The American Clean Energy and Security Act: Myths and Facts of H.R. 2454
Posted on: November 17, 2009
The U.S. House of Representatives approved H.R. 2454, the American Clean Energy and Security Act by Reps. Waxman (D-CA) and Markey (D-MA). Following NAR’s long-standing policy to only take a position on legislation, or provisions within legislation that have a direct affect on real estate, NAR worked with our Congressional allies to strip the Energy Bill of provisions that would have adversely affected our industry.
After multiple consultations with the NAR Climate Presidential Advisory Group, the NAR Land Use, Property Rights and Environment Committee, and state associations who had dealt with energy audit legislation at the state level, the Land Use, Property Rights and Environment Committee directed NAR staff to concentrate on the real estate provisions in the bill. As a result, NAR issued calls for action and made this a talking point for Capitol Hill visits during its recent Midyear meeting.

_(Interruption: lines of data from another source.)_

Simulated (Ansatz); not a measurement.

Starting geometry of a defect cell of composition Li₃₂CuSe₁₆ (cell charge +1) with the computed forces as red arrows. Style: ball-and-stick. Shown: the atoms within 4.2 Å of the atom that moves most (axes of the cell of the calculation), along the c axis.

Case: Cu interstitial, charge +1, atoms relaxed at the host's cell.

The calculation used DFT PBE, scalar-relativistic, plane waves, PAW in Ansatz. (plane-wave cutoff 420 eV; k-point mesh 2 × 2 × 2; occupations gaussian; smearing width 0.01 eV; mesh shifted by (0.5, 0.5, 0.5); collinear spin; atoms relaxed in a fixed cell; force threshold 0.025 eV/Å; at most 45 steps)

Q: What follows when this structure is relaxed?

Overall, REALTORS® succeeded in making a number of positive changes affecting the real estate provisions of the bill. The House-approved bill:
- Does not create a federal energy audit requirement for real property;
- Exempts existing homes and buildings from any federal guidelines for new construction energy efficiency information labels.
- Prohibits the implementation of any labeling during a sales transaction.
- Leaves the decision to states as to whether to require energy audits, disclosures, etc.
- Provides property owners with significant financial incentives, matching grants and tools to make property improvements and reduce their energy bills;
- Prohibits the Environmental Protection Agency from regulating residential and commercial buildings under the Clean Air Act;
- Eliminated an early proposal to allow citizens to sue over minor climate risks under the Clean Air Act; and
- Establishes green building incentives for HUD housing, including a loan program for renewable energy, block grants and credit for upgrades in mortgage underwriting.
For more information about the American Clean Energy and Security Act, see NAR's Information Pack.
The Senate must still pass its version of an energy and climate bill. If this occurs a House–Senate conference committee will be held to reconcile differences between the House and Senate bills.